Net Neutrality under Title II classification is over. The U.S. Federal Communications Commission (FCC) voted 3-2 in favor of repealing the 2015 Net Neutrality Order today. The set of laws which required all wire, cable, radio, and internet providers to not show discrimination or preference towards any person or company- aka “no paid prioritization”- is now no longer in place. FCC Chairman Ajit Pai who proposed the plan believes this vote will benefit everyone. “Prior to 2015, before these regulations were imposed, we had a free and open internet,” Pai said in an interview. “That is the future as well under a light touch, market-based approach. Consumers benefit, entrepreneurs benefit. Everybody in the internet economy is better off with a market-based approach.”
In case you aren’t sure what this all means, let’s break it down. Basically, net neutrality gives people equal access to all websites, as long as it isn’t illegal dark web content. You have a service provider and pay a flat rate for access to the entire internet freely. With the repeal of NN, internet providers will have the choice to make your internet experience become more similar to a cable subscription, fixing prices how they see fit. This could limit your access to how many websites you can reach based on the internet package you have. This is extremely troubling for marginalized groups who are already deep in the digital divide and lack-of-access communities.
There isn’t any guarantee that the IP’s will choose to do this, but the tidbit is that they now actually have the choice to do that with no NN laws restricting them. “If we don’t have net neutrality protections that enforce tenets of fairness online, you give internet service providers the ability to choose winners and losers,” Steve Huffman, chief executive of Reddit, said in an interview. “This is not hyperbole.”
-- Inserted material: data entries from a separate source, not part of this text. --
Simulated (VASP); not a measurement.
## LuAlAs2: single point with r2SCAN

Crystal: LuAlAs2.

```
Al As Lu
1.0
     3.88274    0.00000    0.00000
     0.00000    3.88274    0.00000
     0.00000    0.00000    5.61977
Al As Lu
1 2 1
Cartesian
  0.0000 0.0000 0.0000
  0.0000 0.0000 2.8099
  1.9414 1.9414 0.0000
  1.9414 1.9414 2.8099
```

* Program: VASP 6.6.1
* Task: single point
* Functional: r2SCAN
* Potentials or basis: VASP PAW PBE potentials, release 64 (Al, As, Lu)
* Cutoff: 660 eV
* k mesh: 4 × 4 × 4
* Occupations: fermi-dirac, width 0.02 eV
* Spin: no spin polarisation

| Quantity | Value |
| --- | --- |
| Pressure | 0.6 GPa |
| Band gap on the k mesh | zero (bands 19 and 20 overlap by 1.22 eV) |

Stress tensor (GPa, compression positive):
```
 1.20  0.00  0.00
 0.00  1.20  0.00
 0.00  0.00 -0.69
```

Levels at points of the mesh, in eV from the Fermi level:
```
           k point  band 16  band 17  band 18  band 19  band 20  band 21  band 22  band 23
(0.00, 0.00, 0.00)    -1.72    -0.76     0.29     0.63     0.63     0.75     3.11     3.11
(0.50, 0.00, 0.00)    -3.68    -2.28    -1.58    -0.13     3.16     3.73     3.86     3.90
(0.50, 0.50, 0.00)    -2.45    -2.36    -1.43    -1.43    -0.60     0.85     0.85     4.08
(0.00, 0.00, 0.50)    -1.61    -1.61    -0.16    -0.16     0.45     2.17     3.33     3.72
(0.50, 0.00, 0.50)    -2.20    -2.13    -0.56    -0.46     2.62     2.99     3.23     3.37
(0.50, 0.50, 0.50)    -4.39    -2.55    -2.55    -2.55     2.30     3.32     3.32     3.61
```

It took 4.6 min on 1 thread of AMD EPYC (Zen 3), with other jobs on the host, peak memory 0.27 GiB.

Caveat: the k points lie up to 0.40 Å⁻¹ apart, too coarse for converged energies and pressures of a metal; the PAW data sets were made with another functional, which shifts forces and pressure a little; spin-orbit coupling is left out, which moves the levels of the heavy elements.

This doesn’t mean any changes are going to take hold right away, but over time we may start to. “Your internet Thursday afternoon (today) will not change in any significant and substantial way,” Michael Powell, president of NCTA-The Internet and Television Association, stated prior to the vote.
FCC Commissioner Jessica Rosenworcel, who voted against Pai’s proposal, stated, “What this proposal would do is it would give broadband providers the legal right and the power to start blocking websites, or censoring content if they don’t have a commercial relationship with that content. And so the open internet as we know it could change. Perhaps not immediately, but over time. And I think that’s troubling.”